Question

How do you find the common ratio for \[64,-32,16,-8,4.....\]?

Answer 1

Hint: In this problem, we have to find the common ratio for the given geometric series. We know that, in a geometric series, the common ratio is the ratio of a term with respect to its preceding term. We can divide the term with respect to its preceding term one by one and check whether the result is the same for every term to find the common ratio.

Complete step by step solution:
We know that the geometric series given for which we have to find the common ratio is,
\[64,-32,16,-8,4.....\]
We can assume that, let the ratio between successive terms \[{{a}_{n}}\] and \[{{a}_{n+1}}\] be,
\[{{r}_{n}}=\dfrac{{{a}_{n+1}}}{{{a}_{n}}}\]
We know that the given terms are,
 \[64,-32,16,-8,4.....\]
Where,
\[{{a}_{1}}=64,{{a}_{2}}=-32,{{a}_{3}}=16,{{a}_{4}}=-8,{{a}_{5}}=4\]
We can now find the value of \[{{r}_{1}}\],
 \[\Rightarrow {{r}_{1}}=\dfrac{{{a}_{2}}}{{{a}_{1}}}=\dfrac{-32}{64}=-\dfrac{1}{2}\] …… (1)
We can now find the value of \[{{r}_{2}}\],
\[\Rightarrow {{r}_{2}}=\dfrac{{{a}_{3}}}{{{a}_{2}}}=\dfrac{16}{-32}=-\dfrac{1}{2}\] ……. (2)
We can now find the value of \[{{r}_{3}}\],
 \[\Rightarrow {{r}_{3}}=\dfrac{{{a}_{4}}}{{{a}_{3}}}=\dfrac{-8}{16}=-\dfrac{1}{2}\] …….. (3)
We can now find the value of \[{{r}_{4}}\],
\[\Rightarrow {{r}_{4}}=\dfrac{{{a}_{5}}}{{{a}_{4}}}=\dfrac{4}{-8}=-\dfrac{1}{2}\] ……… (4)
We can now compare the values of (1), (2), (3), (4), we have the same values.
Therefore, the common ratio for the given geometric series \[64,-32,16,-8,4.....\] is \[-\dfrac{1}{2}\].

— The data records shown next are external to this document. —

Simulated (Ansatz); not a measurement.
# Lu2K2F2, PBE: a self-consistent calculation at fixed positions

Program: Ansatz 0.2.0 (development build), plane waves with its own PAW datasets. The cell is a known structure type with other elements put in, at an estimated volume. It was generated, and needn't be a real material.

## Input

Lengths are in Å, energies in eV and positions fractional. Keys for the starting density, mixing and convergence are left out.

Note: Students make mistakes while finding the value of common ration by substituting the correct values in the ratio. We should remember that we can divide the term with respect to its preceding term one by one and check whether the result is the same for every term to find the common ratio.